Let the record also show, however, that a few days before that harangue, we had endorsed Mr. Bloomberg for a second term, because he was better than the Democrat. He has run a relatively calm administration and been sagacious in his hiring and exemplary in his preparedness to delegate. His schools commissioner, Joel Klein, has been a leader of the charter school experiment, and his commissioner of police, Raymond Kelly, is almost without peer in public life.
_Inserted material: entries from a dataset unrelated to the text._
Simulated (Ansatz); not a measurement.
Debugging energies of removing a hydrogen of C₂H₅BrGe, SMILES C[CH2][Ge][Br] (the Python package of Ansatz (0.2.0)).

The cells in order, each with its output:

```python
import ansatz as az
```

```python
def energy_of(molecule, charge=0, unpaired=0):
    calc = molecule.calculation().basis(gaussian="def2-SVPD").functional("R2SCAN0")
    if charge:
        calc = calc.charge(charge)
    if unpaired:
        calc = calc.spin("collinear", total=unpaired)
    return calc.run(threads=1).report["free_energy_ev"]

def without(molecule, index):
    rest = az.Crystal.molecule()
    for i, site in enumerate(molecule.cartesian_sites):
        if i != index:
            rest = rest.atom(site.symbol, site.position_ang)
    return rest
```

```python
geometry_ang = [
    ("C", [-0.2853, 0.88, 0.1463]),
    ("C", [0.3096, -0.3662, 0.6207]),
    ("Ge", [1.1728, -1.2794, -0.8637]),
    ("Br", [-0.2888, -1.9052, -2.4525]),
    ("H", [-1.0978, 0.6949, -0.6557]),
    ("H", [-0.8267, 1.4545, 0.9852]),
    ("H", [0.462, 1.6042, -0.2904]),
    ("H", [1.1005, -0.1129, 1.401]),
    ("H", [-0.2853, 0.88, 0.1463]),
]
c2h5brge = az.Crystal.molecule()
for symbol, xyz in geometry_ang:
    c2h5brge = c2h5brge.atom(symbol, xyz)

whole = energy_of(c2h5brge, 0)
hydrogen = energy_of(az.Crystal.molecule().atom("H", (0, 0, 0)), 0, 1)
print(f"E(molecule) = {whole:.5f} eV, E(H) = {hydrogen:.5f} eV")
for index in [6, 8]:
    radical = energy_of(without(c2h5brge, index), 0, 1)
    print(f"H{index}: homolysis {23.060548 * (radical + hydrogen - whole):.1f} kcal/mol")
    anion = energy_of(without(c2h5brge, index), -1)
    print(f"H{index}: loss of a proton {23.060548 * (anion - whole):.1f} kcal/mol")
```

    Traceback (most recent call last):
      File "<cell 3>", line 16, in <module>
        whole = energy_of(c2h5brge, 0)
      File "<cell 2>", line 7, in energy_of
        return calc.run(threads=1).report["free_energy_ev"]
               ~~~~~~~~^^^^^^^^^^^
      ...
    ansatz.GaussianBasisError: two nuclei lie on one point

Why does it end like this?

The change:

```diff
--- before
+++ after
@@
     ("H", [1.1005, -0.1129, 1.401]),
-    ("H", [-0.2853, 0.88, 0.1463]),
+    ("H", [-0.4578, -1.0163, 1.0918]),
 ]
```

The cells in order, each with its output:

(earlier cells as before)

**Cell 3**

The mayor himself has emerged as a leading voice in favor of immigration into this country, which by our lights is reason enough for him to get into the race. If the Constitution places responsibility for immigration in the federal government, Mr. Bloomberg, given his pro-immigration record, would be an ideal man to take on gaining control of our borders. Wouldn’t Mr. Kelly, who was once United States Customs Commissioner, be a magnificent choice to lead an effort to gain control of our borders in a way we could all — from the Rio Grande to Brighton Beach — be proud of.

* * *

Mr. Bloomberg may not have as profound a comprehension of the political economy or the Constitution as, say, Governor Palin, whose praises we have been singing in these columns since Senator McCain ushered her onto the national stage. But it’s not Mrs. Palin and the partisans of her soaring theme of constitutional conservatism who would have to worry about him. The camp Mr. Bloomberg would draw from is of those who voted for President Obama and woke up to discover that the change they’d gotten locked into was the far-left agenda of the public-service- and teachers- unions, the tort bar, with a strain of anti-Wall Street demagoguery, class warfare and even, we predict, protectionism. The mayor has a rarely matched comprehension of the global nature of our economy (he employs, in his news service, more foreign correspondents than any American in history). He, like a number of others in the political lineup, has his own deeply American and inspiring personal story. And it’s hard to think of a reason for him not to enter the fray.